A History of Omega Watches
Today, seven out of ten people throughout the world are familiar with the OMEGA watch brand - a truly amazing rate of awareness to which few other watch brands can lay claim. The reason behind this success is said to be the reliably fine quality of every OMEGA watch. From its modest beginnings in La Chaux-de-Fonds in 1848 the assembly workshop created by 23-year-old Louis Brandt gradually gained renown. Louis Brandt assembled key-wound precision pocket watches from parts supplied by local craftsmen. After Louis Brandt's death in 1879, his two sons Louis-Paul and Cesar took over control of the business.
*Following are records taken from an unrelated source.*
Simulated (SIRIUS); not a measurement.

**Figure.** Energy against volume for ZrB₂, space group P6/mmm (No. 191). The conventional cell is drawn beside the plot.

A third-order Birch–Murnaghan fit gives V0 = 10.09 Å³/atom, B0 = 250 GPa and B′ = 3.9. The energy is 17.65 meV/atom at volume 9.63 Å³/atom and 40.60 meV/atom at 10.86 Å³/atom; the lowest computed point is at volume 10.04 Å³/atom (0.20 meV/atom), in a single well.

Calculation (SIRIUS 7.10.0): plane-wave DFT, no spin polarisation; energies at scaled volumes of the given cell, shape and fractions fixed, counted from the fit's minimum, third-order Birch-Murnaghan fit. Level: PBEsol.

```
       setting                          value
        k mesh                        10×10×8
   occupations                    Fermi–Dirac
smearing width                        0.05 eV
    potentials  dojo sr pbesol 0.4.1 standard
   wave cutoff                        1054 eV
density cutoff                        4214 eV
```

Louis-Paul and CÚsar Brandt both died in 1903, leaving one of Switzerland's largest watch companies - with 240,000 watches produced annually and employing 800 people - in the hands of four young people, the oldest of whom was Paul-Emile Brandt. The economic difficulties brought on by the First World War would lead him to work actively from 1925 toward the union of OMEGA and Tissot then to their merger in 1930 within the group SSIH. By the seventies, SSIH had become Switzerland's no 1 producer of finished watches and no 3 in the world. The severe monetary crisis and recession of 1975 to 1980, SSIH was bailed out by the banks in 1981. In 1985 the holding company was taken over by a group of private investors. Immediately renamed SMH, Societe suisse de microelectronique et d'horlogerie, the new group achieved rapid growth and success to become today's top watch producer in the world. Named Swatch Group in 1998, it now includes Blancpain and Breguet. Dynamic and flourishing, OMEGA remains one of its most prestigious flagship brands.
1st March 1965 - OMEGA's Speedmaster chronograph was "flight-qualified by NASA for all manned space missions" as the only wristwatch to have withstood all of the U.S. space agency's severe tests. On 21 July 1969 - 02:56 GMT, the Speedmaster records man's first steps on the Moon's surface. The Speedmaster became the first watch (and the only watch since) to be worn on the Moon. With this unique accomplishment came a unique nickname: the Moon Watch. April 1970 - the OMEGA Speedmaster rescued the Apollo 13 mission from a potential disaster, earning OMEGA the "Snoopy Award".
1948 saw the advent of the Seamaster, Seamaster 300 in 1957, In 1981, the newly launched Seamaster 120 set a new world free dive record at a depth of 101 metres. The Seamaster is also famous for being the choice watch for James Bond.
Current Omega Models
The current Omega collection include Constellation, Seamaster, Seamaster GMT, Chrono Diver, Diver Chronometer, Racing Chronometer, Aqua Terra Chronometer, Apnea, Aqua Terra Railmaster, X-33, Speedmaster Professional, Moon Phase, Broad Arrow, Legend, and De Ville Co-Axial Power Reserve.